Post by justsayin on Nov 20, 2008 13:16:50 GMT -5
Well, Lord knows we all need a laugh these days.
Credit to the folks at the Park City Speedskating Club for finding this gem from Dave Barry, back in the SLC Olympic Days, and publishing it again in their monthly newsletter.
Enjoy and see if you recognize "anyone"
"COVERING WINTER GAMES: the long and "short track" of it."
By Dave Barry
Have you ever wondered how professional journalists cover an international sporting event? Well, too bad, because I'm going to tell you.
In February, I spent three weeks at the Winter Olympics in Utah ("Where the Party Never Stops Until 8:30 p.m."). I was part of the press corps swarming around Olympic events in thermal underwear, asking penetrating questions such as: (1) Who won this event?(2) How can you tell? (3) What is this event called again?
As you can see by these questions, the Olympic press corps does not always have a solid grasp on the events it's covering. Take, for example, short-track speed skating. This is one of those sports that nobody you know has ever heard of, let alone participated in. You suspect that the Olympic organizers invent these sports just to see if they can trick the press corps into covering them. Clearly this was the origin of curling ("I know! Let's have the competitors flail the ice with brooms!" "No! Even the press corps isn't stupid enough to fall for THAT!").

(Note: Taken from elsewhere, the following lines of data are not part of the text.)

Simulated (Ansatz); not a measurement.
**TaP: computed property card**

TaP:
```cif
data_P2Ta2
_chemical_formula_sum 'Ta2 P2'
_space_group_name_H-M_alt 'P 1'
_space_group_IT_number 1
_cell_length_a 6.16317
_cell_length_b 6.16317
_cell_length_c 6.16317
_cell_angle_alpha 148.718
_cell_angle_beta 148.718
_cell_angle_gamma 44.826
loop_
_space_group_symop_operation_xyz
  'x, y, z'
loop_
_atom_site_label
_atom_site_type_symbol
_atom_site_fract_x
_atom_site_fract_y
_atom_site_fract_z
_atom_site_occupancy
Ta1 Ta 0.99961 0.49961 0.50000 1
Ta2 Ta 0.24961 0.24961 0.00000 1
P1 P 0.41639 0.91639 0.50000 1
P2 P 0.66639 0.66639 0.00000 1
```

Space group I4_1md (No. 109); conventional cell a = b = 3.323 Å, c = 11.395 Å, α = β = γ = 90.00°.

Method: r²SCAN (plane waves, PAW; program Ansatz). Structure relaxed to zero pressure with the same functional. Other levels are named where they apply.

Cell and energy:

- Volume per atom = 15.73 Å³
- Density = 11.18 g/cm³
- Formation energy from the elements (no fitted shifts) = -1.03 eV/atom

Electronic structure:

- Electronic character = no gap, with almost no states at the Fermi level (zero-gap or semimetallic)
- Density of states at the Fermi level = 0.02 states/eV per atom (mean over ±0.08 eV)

I spent two nights watching short-track speed skating, and I never did figure it out. It consists of people skating around very fast in a little circle, bent way over, with their faces almost touching the skater directly ahead, looking like performers in a musical extravaganza called "Proctologists on Ice."
So far, so good: It appears to be a race. But almost always, just before the end of the race, most of the competitors would fall down. This happened so often it appeared to be the preferred strategy ("Uh-oh! Finish line coming! Time to fall down!").
So the winner often turned out to be a competitor who, until the end of the race, had not been at all competitive. One much publicized Olympic short track event was won by an Australian, who, many eyewitnesses believe, was not even IN the race, because it is a known fact that there is no ice in Australia. This man was sitting off to the side, trying to figure out which skate went on which foot, when suddenly the race officials handed him a gold medal.
On those rare occasions when the leading competitors failed to fall down, the apparent winner would cross the finish line, skate around triumphantly for maybe a minute, and then ... get disqualified. I am serious. In the key races I saw, the officials invariably declared that the winner had violated some rule, and therefore somebody ELSE was the actual winner. Then, no matter who had won, a formal protest would be filed by Korea, which as far as I can tell is the only place in the world that takes this sport seriously.
So imagine you're a journalist covering this event. You watch the big race. At the end, the ice is littered with fallen proctologists. Out of this chaos, a random winner emerges and is immediately disqualified, at which point the formal Korean protest is filed. The crowd, 13,000 people, is on its feet, going: "Huh?"
And now you, the journalist, must write a story on this. Step one is to ask the journalists around you if they have any idea what just happened. (This is basic journalism procedure; it's what enables journalists who cannot correctly fill out their mileage reimbursement forms to write stories about the collapse of Enron.)
Once all the journalists have determined, by interviewing each other, that nobody has the faintest clue how short track speed skating (or Enron) works, it's time for the entire press corps to race downstairs in a mob and interview the participants. The irony is, at least in short-track speed skating, the reporters already know what the participants will say. No matter what question they're asked, they'll shrug and respond: "That's short track!"
This is how they explain EVERYTHING in their sport -the falling down, the disqualifications, everything. If an alien spacecraft crashed onto the ice and a 75-foot high two-headed lobster popped out and sang "My Way," the skaters would shrug and say: "That's short track!"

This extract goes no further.